How to Avoid Cryptocurrency Thefts
Bitcoin itself is tough to hack, thanks to the blockchain framework that underpins it. Since the blockchain is regularly reviewed and updated by the bitcoin community, hacks are unlikely.
But the fact that bitcoin is difficult to hack doesn’t mean that it is 100% safe and secure. There are potential security risks at various stages of the cryptocurrency trading process. Scams like Ponzi schemes and phishing attacks remain some of the popular methods for cybercriminals.
Just as you may keep your gold jewelry in a safe deposit box or your hard-earned cash out of plain sight, it pays to put a little effort into how you manage your digital currencies.
What then can you do to protect your cryptocurrencies against theft? Here’s how to safeguard bitcoins and other cryptocurrencies.

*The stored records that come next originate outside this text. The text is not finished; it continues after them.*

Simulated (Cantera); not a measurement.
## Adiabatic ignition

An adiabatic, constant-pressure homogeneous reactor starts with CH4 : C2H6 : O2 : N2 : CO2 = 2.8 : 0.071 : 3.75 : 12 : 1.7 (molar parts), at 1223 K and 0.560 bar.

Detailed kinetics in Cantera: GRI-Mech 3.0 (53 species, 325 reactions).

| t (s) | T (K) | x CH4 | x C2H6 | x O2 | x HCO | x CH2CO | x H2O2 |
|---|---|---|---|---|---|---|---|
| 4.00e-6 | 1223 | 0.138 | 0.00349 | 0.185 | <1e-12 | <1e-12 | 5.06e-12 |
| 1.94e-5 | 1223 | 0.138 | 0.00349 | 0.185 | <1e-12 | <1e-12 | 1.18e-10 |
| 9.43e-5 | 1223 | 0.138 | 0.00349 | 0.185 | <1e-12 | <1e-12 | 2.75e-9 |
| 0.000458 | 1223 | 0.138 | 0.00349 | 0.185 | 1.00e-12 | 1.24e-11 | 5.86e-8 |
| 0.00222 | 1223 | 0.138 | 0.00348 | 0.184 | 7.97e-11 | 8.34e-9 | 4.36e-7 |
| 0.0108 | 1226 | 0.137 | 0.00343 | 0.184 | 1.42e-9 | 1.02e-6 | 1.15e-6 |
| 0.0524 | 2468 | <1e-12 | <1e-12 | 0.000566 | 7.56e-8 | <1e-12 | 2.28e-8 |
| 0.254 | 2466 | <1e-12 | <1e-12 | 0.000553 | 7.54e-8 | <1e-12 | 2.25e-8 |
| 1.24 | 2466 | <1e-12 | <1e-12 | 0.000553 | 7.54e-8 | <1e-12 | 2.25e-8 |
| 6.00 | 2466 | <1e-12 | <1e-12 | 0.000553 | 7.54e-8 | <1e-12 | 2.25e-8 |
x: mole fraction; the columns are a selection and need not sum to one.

Hot storage and cold storage
It is worth noting there are two types of cryptocurrency storage: hot storage and cold storage. Hot storage is akin to the traditional wallets that you carry in your pocket. Hot storage is when you keep your digital coins in a device which is directly connected to the internet. However, if you keep your digital assets in hot wallets like Coinbase, Bitfinex or Binance, then you’re putting the ownership of your coins under grave risk.
Pros of hot storage
- A wide range of options to choose from;
- Easy to access funds;
- Great User Interface.
Cons of hot storage
- Hacking hot wallets is easy.
If you are keeping large amounts of cryptocurrency, consider creating an offline or cold wallet to store your coins. Cold storage is somehow similar to your bank account as it is not connected to the internet. If you want to keep your virtual coins secure for an extended period of time, then you should use cold storage as it is more secure.
Pros of cold storage
- More secure than hot wallets;
- As it is completely offline, this provides a greater level of safety.
Cons of cold storage
- Cold storage devices are expensive;
- Not ideal for regular or quick transactions.
Types of Cold Wallets
1. Paper Wallet
Paper wallet involves printing public and private keys on a physical paper. They are cold storage (offline storage), meaning they cannot be attacked or hacked by evil profiteers. The keys are printed in the form of QR codes. You can scan these codes in the future for all your transactions.
If precautions are followed, there is no possibility of your private keys being revealed to anyone else. This means the importance of keeping a backup of them cannot be overemphasized.
If you lose your private key, you lose the entire money in your paper wallet. But then again, that is true for every cryptocurrency wallet out there.
Note that at the end of the day, a paper wallet is still paper. It is very fragile and can easily get worn out over time. Or anyone can photograph it and steal your coins. The best solution is to keep a small portion of your cryptocurrency in a paper wallet and some in a hardware wallet. As the adage goes, “do not keep all your eggs in one basket.”
2. Bitcoin desktop wallet
Basically, desktop wallets refer to wallets that store public and private keys for your digital assets on your hard drive. Usually, cryptocurrency desktop wallets are renowned for having advanced security levels. They are thought to be more secure than virtual wallets as they are more difficult to steal.
Popular desktop wallets include: Hive (OS X) and DarkWallet. If you want high levels of security, then these might be the right crypto wallets for you. However, use of desktop wallets is limited due to the immobile nature of desktops. Also, a desktop wallet needs to be connected to the internet in order to gain full access to your private key. Desktop wallets require downloading and syncing the entire blockchain. These make them inconvenient.
3. Hardware wallets
Cryptocurrency can be stored in physical devices. Such devices are called hardware wallets. They use encryption to keep your private keys secure. Hardware wallets are typically small and portable in nature. Normally, they are connected to a laptop or even smartphone to access the wallet software. Popular hardware wallets include Open Source Trezor and Ledger Nano S. Unlike desktop wallets, hardware wallets don’t require downloading and syncing of the entire blockchain. The wallets are also portable. For a large amount of cryptocurrency, hardware wallets are a great solution.
A hot wallet is convenient, but security could be a big problem. Hot wallets should be thought of as the cryptocurrency equivalent of walking around with hard cash. This is considered less secure than keeping the money in the bank. The safest option is, therefore, a cold wallet. Even so, some cold wallets can be affected by malware that might be hosted on the hardware. For this reason, it’s recommended to have a properly updated security solution to run full scans frequently.